The ARP frame format is pretty straight-forward. The first 8 bytes will never change, but the rest of the frame will have different sizes depending on the type of hardware and protocol addresses being used.
In our example of resolving an IPv4 address to a MAC address, the ARP frame is contained inside an ethernet frame. The source MAC address used will be the sender’s MAC address, but the destination MAC address is set to the special ff:ff:ff:ff:ff:ff address which is the broadcast address. I have also seen 00:00:00:00:00:00 used since the Ethernet frame itself will be addressed to the destination of ff:ff:ff:ff:ff:ff. The frame will be sent to all hosts on the same broadcast domain. This also means that ARP will only work when trying to resolve hosts on the same broadcast domain.
ARP In Action
I will be showing the two basic ARP operations today: ARP request and ARP reply. An ARP request is when a host does not know the destination MAC address and asks if anyone knows it, and an ARP reply is when the host that does have the original target IP address replies with its MAC address. When a host successfully uses ARP to find the MAC address for a specific IPv4 address, it will populate the binding in what is known as the ARP table or ARP cache. This allows the host to quickly lookup the IP to MAC binding in the future without having to broadcast another ARP request. The normal timeout of the ARP table/cache is 20 minutes, but most hosts and devices allow for the timeout value to be changed. I will be demonstrating ARP in two examples. First will be hosts on the same subnet connected by a switch, and the second will be two hosts on different subnets connected by a router.

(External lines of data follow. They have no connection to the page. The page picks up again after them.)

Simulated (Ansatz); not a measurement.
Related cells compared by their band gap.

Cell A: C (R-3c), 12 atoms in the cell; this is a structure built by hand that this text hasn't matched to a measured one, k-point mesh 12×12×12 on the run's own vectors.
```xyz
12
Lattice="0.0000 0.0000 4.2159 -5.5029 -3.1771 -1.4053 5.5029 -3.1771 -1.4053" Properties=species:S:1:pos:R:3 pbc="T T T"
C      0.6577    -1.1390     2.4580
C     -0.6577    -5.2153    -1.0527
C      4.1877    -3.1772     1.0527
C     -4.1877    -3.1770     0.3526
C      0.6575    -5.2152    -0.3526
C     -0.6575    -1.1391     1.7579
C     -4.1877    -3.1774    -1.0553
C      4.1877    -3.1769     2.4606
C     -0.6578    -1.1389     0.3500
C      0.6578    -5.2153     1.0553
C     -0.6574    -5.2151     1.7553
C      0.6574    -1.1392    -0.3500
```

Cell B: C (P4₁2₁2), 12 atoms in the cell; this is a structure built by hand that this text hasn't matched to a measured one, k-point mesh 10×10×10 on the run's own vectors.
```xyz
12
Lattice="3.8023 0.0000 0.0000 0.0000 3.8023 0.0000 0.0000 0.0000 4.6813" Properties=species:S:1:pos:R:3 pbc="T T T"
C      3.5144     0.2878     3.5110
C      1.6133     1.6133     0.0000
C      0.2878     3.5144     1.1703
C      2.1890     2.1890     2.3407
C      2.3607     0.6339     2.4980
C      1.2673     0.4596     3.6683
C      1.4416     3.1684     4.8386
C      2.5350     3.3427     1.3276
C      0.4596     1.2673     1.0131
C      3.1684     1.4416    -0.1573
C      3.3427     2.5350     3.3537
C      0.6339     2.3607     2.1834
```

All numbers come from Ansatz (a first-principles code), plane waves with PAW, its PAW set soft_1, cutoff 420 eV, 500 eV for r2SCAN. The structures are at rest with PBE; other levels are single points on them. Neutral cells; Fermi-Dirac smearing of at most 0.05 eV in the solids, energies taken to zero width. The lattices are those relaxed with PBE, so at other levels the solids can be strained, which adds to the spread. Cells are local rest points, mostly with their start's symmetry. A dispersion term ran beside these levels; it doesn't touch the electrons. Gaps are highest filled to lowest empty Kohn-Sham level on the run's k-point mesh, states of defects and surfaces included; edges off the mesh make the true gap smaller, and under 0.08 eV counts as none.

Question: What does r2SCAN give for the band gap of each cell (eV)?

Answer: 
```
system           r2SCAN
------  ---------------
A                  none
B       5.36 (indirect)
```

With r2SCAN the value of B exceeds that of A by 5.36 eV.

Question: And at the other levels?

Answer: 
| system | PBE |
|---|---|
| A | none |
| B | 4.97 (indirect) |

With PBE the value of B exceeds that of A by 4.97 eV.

ARP Request & Reply: Same Subnet
The topology for this example will consist of three hosts connected to the same switch. I am using three hosts so that I can demonstrate how the ARP request is sent it all hosts, but the ARP reply is only sent to the original requestor. I will be configuring all hosts for the 192.168.1.0/24 subnet using VPCS hosts in GNS3, as depicted below:
Make note of the MAC addresses for each hosts. To demonstrate ARP, I will be pinging from one host to another. You can use the “show arp” command on the VPCS hosts to ensure that there are no MAC to IP bindings already in the ARP table:
Before I try to ping, I started a packet capture on each host connection by right clicking on the connection and selecting “start capture.”
I will now ping 192.168.1.3 from 192.168.1.2. Lets first look at the Wireshark capture from 192.168.1.2’s connection to the switch.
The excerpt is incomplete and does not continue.